Recently, I spoke with a Director of Product about new features her company is gearing up to release as enhancements to an existing product whose growth has slowed.
We discussed the current roadmap and the product backlog. I probed on a particular feature and asked what I thought were simple questions:
- How pervasive is the problem to customers, and to the market?
- What is the revenue opportunity (current customers; current market potential)?
Her response left me wondering if enough discovery had been done.
Clarify Why
When features are added to a product, there can be different desired outcomes. Many features are designed to generate revenue; others reduce expenses. Some features are developed to simplify a product’s use. Still others are created to address a legal issue – think about updates to HIPAA policy for products and services within the healthcare industry.
So, when simple questions fail to clarify the reason why time, money and resources are being spent, that’s a warning sign.
- Is there a problem that a customer (or the market) cares about?
- How significant is this problem?
- Does the size (or the impact) justify the effort?
Teams should look to solve the problems that reduce pain for customers. Clearly articulate the problem. Identify the size of the problem and the impact of a solution. Determine how to solve the problem, profitably.
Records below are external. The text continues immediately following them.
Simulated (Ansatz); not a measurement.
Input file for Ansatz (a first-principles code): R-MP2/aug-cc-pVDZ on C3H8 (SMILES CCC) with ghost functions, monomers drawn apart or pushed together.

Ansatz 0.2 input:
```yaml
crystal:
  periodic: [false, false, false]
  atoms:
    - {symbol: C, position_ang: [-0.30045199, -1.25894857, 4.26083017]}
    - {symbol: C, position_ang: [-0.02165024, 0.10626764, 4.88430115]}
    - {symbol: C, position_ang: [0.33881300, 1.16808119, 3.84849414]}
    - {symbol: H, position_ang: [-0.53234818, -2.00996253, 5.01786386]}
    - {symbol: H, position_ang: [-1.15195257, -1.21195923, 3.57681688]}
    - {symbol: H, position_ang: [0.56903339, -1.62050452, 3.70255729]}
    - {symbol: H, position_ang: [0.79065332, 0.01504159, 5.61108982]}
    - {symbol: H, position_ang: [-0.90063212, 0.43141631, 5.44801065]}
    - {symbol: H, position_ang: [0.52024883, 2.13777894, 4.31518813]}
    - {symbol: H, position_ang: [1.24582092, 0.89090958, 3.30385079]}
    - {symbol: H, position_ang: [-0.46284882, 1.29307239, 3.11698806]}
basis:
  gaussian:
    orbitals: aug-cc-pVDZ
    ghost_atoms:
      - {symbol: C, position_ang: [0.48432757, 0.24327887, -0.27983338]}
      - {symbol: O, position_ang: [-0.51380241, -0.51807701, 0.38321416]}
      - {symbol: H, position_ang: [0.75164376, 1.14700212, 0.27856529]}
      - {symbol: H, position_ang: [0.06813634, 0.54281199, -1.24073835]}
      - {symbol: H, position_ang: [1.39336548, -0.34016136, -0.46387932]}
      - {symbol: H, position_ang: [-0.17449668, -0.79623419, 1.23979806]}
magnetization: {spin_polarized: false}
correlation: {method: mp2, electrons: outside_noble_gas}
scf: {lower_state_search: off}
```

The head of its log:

The Reality-Check Questions
Once a feature gets put on a roadmap, the feature takes on a life of its own. Momentum is a powerful thing. Teams may start building a feature simply because it’s the next ticket in line, perhaps assuming that someone in the organization validated that a customer (or the market) wants or needs it.
In addition to the above, here are several other questions that should be considered:
- How is the customer solving this problem right now?
- How are non-customers addressing this same issue?
- Is what you’re proposing significantly better than the current solution?
Your Guardrail
“We can….but should we?” should be your guardrail.
Every feature added to a roadmap takes time and money away from the core business. If it doesn’t solve a real, verified market pain – and if internal teams aren’t totally aligned on it – it belongs in the archives.
To pressure-test your roadmap even further, ask two more things:
- What happens if we choose NOT to build this? (If the answer is ‘not much,’ cut it.)
- Is the customer actually willing to pay for this?